Eiko Carol
Final Fantasy IX
Final Fantasy IX
Everything about this costume makes me smile. I love it!
As a kid I absolutely loved Final Fantasy IX and Eiko was my favourite character. Some of the first fan art I ever drew was of her, and I vividly remember wanting to be her! Eiko had always been a dream costume of mine, and when Yuka approached me about entering the qualifiers for World Cosplay Summit with her, she became my next big project!
After making Totori earlier in the year I decided to pay extra attention to detail with Eiko, researching suitable materials and considering the proportions of the costume – especially next to Yuka’s costume, Vivi, which was designed to suit his shorter height. It was a really fun project to collaborate on with a lot of happy memories attached to it.

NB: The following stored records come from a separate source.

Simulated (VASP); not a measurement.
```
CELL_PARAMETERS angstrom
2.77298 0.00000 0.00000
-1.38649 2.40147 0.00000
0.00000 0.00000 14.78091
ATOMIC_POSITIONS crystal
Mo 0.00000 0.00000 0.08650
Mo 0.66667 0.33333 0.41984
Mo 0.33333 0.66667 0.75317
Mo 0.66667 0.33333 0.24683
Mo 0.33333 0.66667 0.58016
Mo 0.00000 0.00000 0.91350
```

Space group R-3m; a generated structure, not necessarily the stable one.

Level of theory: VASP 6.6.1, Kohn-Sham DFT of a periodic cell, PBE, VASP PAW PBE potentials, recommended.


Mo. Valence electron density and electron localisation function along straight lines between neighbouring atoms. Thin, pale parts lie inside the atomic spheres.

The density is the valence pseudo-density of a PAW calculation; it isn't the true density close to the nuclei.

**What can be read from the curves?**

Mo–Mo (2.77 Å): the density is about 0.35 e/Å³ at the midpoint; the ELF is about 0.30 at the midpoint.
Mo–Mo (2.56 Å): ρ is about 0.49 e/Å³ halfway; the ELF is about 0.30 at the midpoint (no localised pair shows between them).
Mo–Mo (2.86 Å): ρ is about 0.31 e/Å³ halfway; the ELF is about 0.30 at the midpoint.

We worked together for roughly 3 weeks to enter the qualifiers for World Cosplay Summit in 2012.. and somehow, we ended up winning! Once the excitement had settled, we did a photoshoot together to celebrate our award before jetting off to Japan.
Unfortunately some parts are damaged beyond repair and need remaking, so this costume is currently retired until they are replaced.
Materials Used:
Cosplayers Featured:
Construction Notes:
You can see a selection of progress images in the Construction Gallery.
Where do I begin? The first step I took was to source the materials for the costume – Eiko lives in a desert so I wanted to use rustic, natural materials that would suit her environment for her outfit. Fabrics like canvas with a big open weave and heavy cotton were ideal. The only exception was the bodysuit which was made from spandex to ensure a close fit to match the design.
The wig is a 55cm Wig in Dark Blue from Ruler with Royal Blue Wefts sewn in as highlights. I styled the fringe and Yuka kindly styled the rest of it into a bob. She did an amazing job! Once it was trimmed, the hairbow was sewn into the wig so it stays in place. The bow is made from a patterned cotton with a thin layer of interfacing inside. The horn is made from Sculpey Light which was inserted through a hole in the wig and glued into place.
The bodysuit is made from pink spandex. I wear nipple pasties and anti-VPL underwear with this – thankfully the spandex is opaque enough to hide what’s underneath! The pattern was made by tracing a one-piece swimsuit and adding legs to it. Once the basic shape was cut, it was pinned to my body and resewn to get a closer fit.
The top is made from heavy cotton. The colour was perfect and the body of the fabric allowed it to drape very nicely on the oversized sleeves. The top was cut as all one piece and the sleeves were made as a wide panel with multiple darts. Once the darts were sewn, they were attached to the gloves at the wrist with elastic to get a comfortable fit. The gloves are oversized with padding inserted between the fingers. Inside the sleeves there are two tubes of white jersey connecting to a smaller set of gloves that fit my hands more comfortably.
Unfortunately, the fabric used is not colourfast (I didn’t realise this until I had cut and sewn all of the pieces together..), so it needs remaking before I can wear her again.
There are two small holes in the back of the top where the wings fit through. These are made from Sculpey Light by Yuka. This unfortunately made the wings quite fragile. If I remake them I’ll use a small harness inside with a lighter material for these instead.
The dungarees are made from canvas and lined with open-weave cotton with a layer of batting inside to keep their shape. All of the fastenings are functional, so they’re very easy to get in and out of using the clips. The sides are lined with eyelets, laced with cord. There are three small pockets made from faux leather on the side of the leg which close with snap fasteners. The pattern was drafted by myself by drawing and re-drawing a large, exaggerated leg and fitting it to my body over and over until it hung correctly.
The belt is made from a really heavy woven upholstery cotton. I loved the colour and texture of it. There are functional fastenings on the front so it opens and closes easily. The D-Ring detail is sewn into place and finished with extra studs attached with glue.
The bottom of the dungarees is gathered and attaches to the socks. This way everything stays in place and the socks can’t fall down or shift! I couldn’t find jersey in an appropriate colour so they are made from the reverse side of stretch velour (so as you’d expect the inside feels pretty gross when they’re worn).
The shoes are boots with a cotton cuff attached. I bought the shoes 3 sizes larger than my own feet to make them look bigger and stuffed the toes.
The Fairy Flute prop is made from an actual tree branch that was trimmed to size, painted, varnished and finished with cord and fake leaves. I wanted everything to be rustic and “genuine” and the flute was no exception! While getting feedback from the judges for WCS, this was one of the main things they appreciated about my costume!